Posted: Nov 28, 2016 11:33 am
by archibald
GrahamH wrote:I think I know what you mean, but wrt free will I think we need to consider the situation where we experience anticipation of events yet to occur. Anything where there is confabulation after the event is really not a candidate for free will. We need thought preceding action. We need the "conscious choice", however that works.

Of course the relevant event in those cases is what brings about the experience of the anticipatory thought and action, so confabulation can still apply, but the event is hidden.


Yes, what you describe is arguably just another confabulation process, which at first sight seems different but isn't really. I suppose the confabulation in that case is 'you' thinking you're in charge of the foresight, when, how can 'you' be, without you having some version of a laws-of-nature-defying hommunculi directing your mental traffic?


It's also interesting to ask what foresight and anticipation are. My guess is that they're (automatically/instictively induced) 'dry runs' (tests) made up of regurgitated memories. In that sense, foresight is possibly not much different to hindsight. I mean, I would have trouble imagining something that I had no experience of whatsoever. I don't think I could manage that. For example, if we could hypothetically ask a newborn baby what it thinks is going to happen next, I'm not sure it would be able to tell us much, even assuming it could somehow communicate. :)

GrahamH wrote:It seems to me that experience is all about self understanding, modelling the organism as a unified subject has considerable value, from working out where the body is, what moves it can make, to what it will do in those supposedly "realisable alternatives". Beyond the basic sensory information there is the experiential context that "I see a tree". Imagine experience as a virtual world model of an agent in a location with various states and dispositions. This allows prediction of what's about to happen. It's like tracking other entities, but applied to self, with much richer input. It is highly functional, but the causl effects arise from the simulation activity, rather than the simulated self. Calculating the subjective state is valuable without literally being the subjective entity. Still, if the subjective state is there as a construct that has been worked out there is a good chance of mistaking the model for an agent that is doing things in and of itself. You go and get a sandwich because you feel hungry and want to eat vs. the brain responding to physiological state to work out that you are in a hunger state and in doing so precipitating behaviour to get food. If the various physiological information was not integrated into "hunger" coordinated "strategic" behaviour to stay alive would be difficult.
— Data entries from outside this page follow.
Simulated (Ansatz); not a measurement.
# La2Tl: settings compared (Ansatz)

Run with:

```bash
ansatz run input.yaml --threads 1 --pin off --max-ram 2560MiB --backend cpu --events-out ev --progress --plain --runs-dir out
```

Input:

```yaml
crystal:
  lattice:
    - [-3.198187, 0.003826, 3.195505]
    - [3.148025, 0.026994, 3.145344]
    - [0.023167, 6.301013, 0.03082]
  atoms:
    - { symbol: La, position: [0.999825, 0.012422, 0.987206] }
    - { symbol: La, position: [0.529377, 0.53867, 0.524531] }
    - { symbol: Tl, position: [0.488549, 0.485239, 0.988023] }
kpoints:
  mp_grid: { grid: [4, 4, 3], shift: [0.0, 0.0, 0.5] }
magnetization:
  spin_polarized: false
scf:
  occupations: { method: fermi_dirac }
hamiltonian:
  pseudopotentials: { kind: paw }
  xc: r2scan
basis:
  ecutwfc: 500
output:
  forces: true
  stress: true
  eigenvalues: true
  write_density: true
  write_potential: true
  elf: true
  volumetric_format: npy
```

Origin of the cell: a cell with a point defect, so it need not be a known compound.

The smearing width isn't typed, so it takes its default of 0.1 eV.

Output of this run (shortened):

Yes, but it would seem to me that all this calculating, predicting and learning could be automatically (algorithmically) done (and I'm thinking, more efficiently) without 'you' thinking 'you' are in charge of any of it. This is, after all, the way it works for the vast majority of the things happening in our brains and bodies. So the question is, why does an apparently tiny minority of them 'break the surface'?

I agree with you that it seems to help sustain in us a sense of self, I'm just not sure why we even have or need such a thing in the first place.

Personally, mine is a pain in the ass quite a lot of the time and not all that attractive. :)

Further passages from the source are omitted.